I want to tell you how moved I was when I read on several blogs I follow that someone had typed “I wish I didn’t have Aspergers” into google. Not least because the same day my son had yelled, on the verge of meltdown, “I wish I didn’t have dyspraxia and dyslexia and all THIS STUFF!” There is nothing worse than seeing someone in pain, and being powerless to fix it for them. It’s worse than being in pain yourself.
I know something about Aspergers and autism. Through friends, advocates and reading blogs I think I’ve come a long way in my understanding of it. I know more about wishing you’re not who you are.
I’ve struggled with depression for a long time. There have been many moments in my life when I wished I wasn’t me. There are all sorts of bits of myself, physically mentally and emotionally, that at various points I’ve wished away.
I know that it doesn’t matter what I look like, how other people see me, that so long as I try my best to be a good person that’s what matters. For a long time I was surrounded by people who told me I was worthless, and for a long time I believed them. Bullying saps your soul. It’s hard to believe that being unique and true to yourself is fine when people are telling you daily that this isn’t the case. I was 33 when I realised that I was fine. Until then I thought there must be something wrong with me. Once I made the decision to surround myself with people who truly cared, who love me as I am, things became easier. I could still list many things I would change, and I have days when I hate myself, but not nearly as often.
It tears me up to see how aware my son is of not being “normal”. It isn’t fair that he struggles so badly, but I can’t change it. I wish I could stop him wishing to be someone else.
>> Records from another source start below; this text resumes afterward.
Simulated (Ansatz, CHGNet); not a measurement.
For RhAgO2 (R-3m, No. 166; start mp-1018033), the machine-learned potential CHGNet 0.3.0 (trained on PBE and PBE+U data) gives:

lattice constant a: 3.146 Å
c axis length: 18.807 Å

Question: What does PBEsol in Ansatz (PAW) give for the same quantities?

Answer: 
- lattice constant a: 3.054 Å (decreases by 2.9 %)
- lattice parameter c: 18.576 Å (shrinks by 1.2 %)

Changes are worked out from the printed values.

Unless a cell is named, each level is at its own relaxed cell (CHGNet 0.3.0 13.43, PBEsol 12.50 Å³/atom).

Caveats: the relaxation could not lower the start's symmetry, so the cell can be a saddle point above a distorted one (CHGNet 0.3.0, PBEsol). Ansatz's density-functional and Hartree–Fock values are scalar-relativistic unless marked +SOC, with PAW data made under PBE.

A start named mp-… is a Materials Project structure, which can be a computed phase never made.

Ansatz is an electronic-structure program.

If I could change him, would I?
I’d like to take away the dyslexia, so he could get what’s in his head out and let everyone see how brilliant his ideas are.
I’d like to take away the dyspraxia, so his body would do what he tells it to and he wouldn’t feel so frustrated.
I wouldn’t change how he sees the world. I can’t separate out which bits are “autistic traits” and which bits are him. It’s challenging, and it’s hard at times, that’s true. But it’s also inspiring. He’s taught me to see the whole world in a new way. And he wouldn’t be him if he didn’t think like that, view the world that way.
I don’t know who you are or how old you are. I hope you realise that when people say they hate Aspergers or autism they don’t mean they hate you. They hate that you’re struggling. They wish you had it easier. And if people do say they hate you or that you’re less than them because of who you are, I hope you have the strength to walk away, and find the people who appreciate you. You will find them.
There’s plenty in life that’s painful and unfair. I hope you can focus your efforts on the things that can be changed, and find somewhere safe and supportive to let off steam about the things that can’t be changed. It’s fine to feel frustrated, it’s fine to feel angry, so long as you’re not overtaken by it and targeting it at yourself.